If you wanted a financial audit, there would be no shortage of third parties who could tell you exactly what to look for in a qualified auditor. That kind of information is a little more difficult to find for process safety management (PSM) auditors. The PSM standard simply requires that the audit be conducted by “at least one person knowledgeable in the process.” That’s not a lot to go on.
The Institute of Internal Auditors has created a competency framework for EHS auditors that could be especially useful to employers who are planning their next PSM compliance audit. The framework suggests general competencies, functional competencies, and technical competencies that make for a skillful EHS auditor. Yesterday, we looked at the general and functional competencies they recommend for EHS auditors; today, we’ll look at some of the more EHS-specific competencies, with an eye to how they apply to PSM audits.
The Institute of Internal Auditors divides EHS technical competencies into generally-applicable skills and skills that apply to specific assignments. Their recommended generally-applicable competencies include:
- Internal management controls. This is an organization-specific skill set that an auditor needs in order to make sure that the information needed to detect and prevent compliance issues is up to date and accurate.
- Statistics and probability. Basic statistics and probability knowledge is essential for determining how many samples are needed to provide a representative sample and to understand the various qualitative limits that apply to EHS issues in the workplace.
- Risk assessment. Process safety management is not just about regulatory compliance; it is also about risk management, and risk management begins with risk assessment. Auditors need to have a solid grasp of risk assessment terms and procedures.
- Regulatory knowledge. In any EHS area, and in PSM especially, it is vital for an auditor to have a broad knowledge of the applicable regulations and how they apply to the workplace.
- Sustainability and corporate social responsibility. An EHS auditor must understand how EHS activities fit into broader corporate goals, and PSM is just one of the many regulations that can have an impact on risk and long-term sustainability.
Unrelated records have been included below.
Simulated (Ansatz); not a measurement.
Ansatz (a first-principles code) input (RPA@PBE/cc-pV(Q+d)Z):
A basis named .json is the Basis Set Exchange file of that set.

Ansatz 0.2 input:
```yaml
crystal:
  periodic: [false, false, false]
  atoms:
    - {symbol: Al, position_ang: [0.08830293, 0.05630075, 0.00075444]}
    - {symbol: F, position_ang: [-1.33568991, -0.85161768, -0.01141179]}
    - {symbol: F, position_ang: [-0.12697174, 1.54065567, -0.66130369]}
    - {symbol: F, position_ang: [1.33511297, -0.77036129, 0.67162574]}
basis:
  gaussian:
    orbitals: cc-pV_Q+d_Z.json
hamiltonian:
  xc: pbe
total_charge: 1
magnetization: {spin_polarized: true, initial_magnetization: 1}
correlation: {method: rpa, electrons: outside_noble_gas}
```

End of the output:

Some types of audits require even more specific skills. An auditor conducting a PSM audit will benefit from careful study and application of:
- Chemical hazards. The effective management of highly hazardous chemicals regulated under the process safety standard demands knowledge of the chemicals in a covered process and their hazards.
- Health and safety knowledge. In order to evaluate the safety of a covered process, some knowledge of the technical principles of the process is required.
- Process operations. An overall understanding of the processes in the workplace, particularly the covered processes, is needed in order to conduct a risk assessment.